LeetCode 322. Coin Change

Description

https://leetcode.com/problems/coin-change/

You are given coins of different denominations and a total amount of money amount. Write a function to compute the fewest number of coins that you need to make up that amount. If that amount of money cannot be made up by any combination of the coins, return -1.

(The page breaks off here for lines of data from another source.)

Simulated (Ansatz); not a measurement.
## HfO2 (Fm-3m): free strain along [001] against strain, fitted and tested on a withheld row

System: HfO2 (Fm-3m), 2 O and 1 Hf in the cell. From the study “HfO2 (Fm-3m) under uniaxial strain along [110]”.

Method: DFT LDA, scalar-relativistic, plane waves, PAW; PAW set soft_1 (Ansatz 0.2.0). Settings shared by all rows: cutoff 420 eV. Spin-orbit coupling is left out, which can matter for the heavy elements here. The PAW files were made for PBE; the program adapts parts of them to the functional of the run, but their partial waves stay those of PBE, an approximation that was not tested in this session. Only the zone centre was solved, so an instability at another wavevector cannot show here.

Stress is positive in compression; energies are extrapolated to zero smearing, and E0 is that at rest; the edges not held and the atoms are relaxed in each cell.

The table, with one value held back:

You may assume that you have an infinite number of each kind of coin.

Example 1:

Input: coins = [1,2,5], amount = 11
Output: 3
Explanation: 11 = 5 + 5 + 1

Example 2:

Input: coins = [2], amount = 3
Output: -1

Example 3:

Input: coins = [1], amount = 0
Output: 0

Example 4:

Input: coins = [1], amount = 1
Output: 1

Example 5:

Input: coins = [1], amount = 2
Output: 2

Constraints:

  • 1 <= coins.length <= 12
  • 1 <= coins[i] <= 231 - 1
  • 0 <= amount <= 104

Explanation

dynamic programming array to indicate how many coins needed to make up every amount

Python Solution

class Solution:
    def coinChange(self, coins: List[int], amount: int) -> int:
        
        MAX = sys.maxsize
        result = [MAX for i in range(0, amount + 1)]
            
        result[0] = 0
        
        for i in range(1, amount + 1):
            for coin in coins:
                if i - coin < 0:
                    continue
            
                result[i] = min(result[i], result[i - coin] + 1)
        
        
        if result[amount] == MAX:  
            return -1
        
        return result[amount]
            
  • Time complexity: ~N*M, M is amount
  • Space complexity: ~M, M is amount

2 Thoughts to “LeetCode 322. Coin Change”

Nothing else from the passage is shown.